The value of commercial property is generally tied to interest rates.
Higher interest rates generally cause commercial property prices to fall due to higher financing costs. This is one of the main reasons for the 40% drop in Supermarket Income's share price since summer 2022.
The stock price chart looks concerning, but overall I think the stock's valuation today is much more attractive than it was two years ago.
Buyers can now purchase shares at a discount of more than 15% to the June 2024 net asset value of 87 pence per share. This is a useful safety margin in case market conditions remain difficult.
There is also the dividend yield. The current 8.5% dividend yield is much more attractive to me than the sub-5% yield on offer in June 2022.
Interest rate uncertainty
To be clear, higher interest rates create some risk. Supermarket Income had net debt of £655.5m at the end of June, representing a loan-to-value ratio of 37%.
If higher interest rates make it more expensive to refinance this debt, then dividend payments could be restricted. I can't completely rule out the risk of a dividend cut, which would likely lead to further declines in the share price.
However, my analysis suggests that Supermarket Income's dividend should remain safe, as long as interest rates don't continue to rise.
Fortunately, most investors expect interest rates to decline over the next year. If this happens, the company says lower rates should help support “long-term earnings and dividend growth”.
Another piece of good news for me is the recent insider buying. The two directors of Supermarket Income's investment team each spent £200,000 on shares in September. I'd like to think this reflects a positive view on the REIT's prospects.

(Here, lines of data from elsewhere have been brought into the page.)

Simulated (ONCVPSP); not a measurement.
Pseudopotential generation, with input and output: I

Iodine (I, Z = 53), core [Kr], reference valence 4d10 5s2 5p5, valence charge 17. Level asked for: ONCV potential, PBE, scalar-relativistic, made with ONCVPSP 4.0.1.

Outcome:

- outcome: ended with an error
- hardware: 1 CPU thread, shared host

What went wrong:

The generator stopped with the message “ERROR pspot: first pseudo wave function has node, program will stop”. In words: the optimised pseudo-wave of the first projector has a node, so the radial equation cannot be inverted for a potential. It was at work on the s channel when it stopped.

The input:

Buy to earn passive income
Broker forecasts suggest Supermarket Income will pay a dividend of 6.12 pence per share by 2024.
To generate a monthly passive income of £150, you would need to buy 29,142 shares. That would cost around £20,750, based on the share price of 71p at the time of writing.
In addition to the dividend income from this stock, I expect to enjoy some capital gains over time.
Overall, I think this stock looks like a decent option right now for my income portfolio.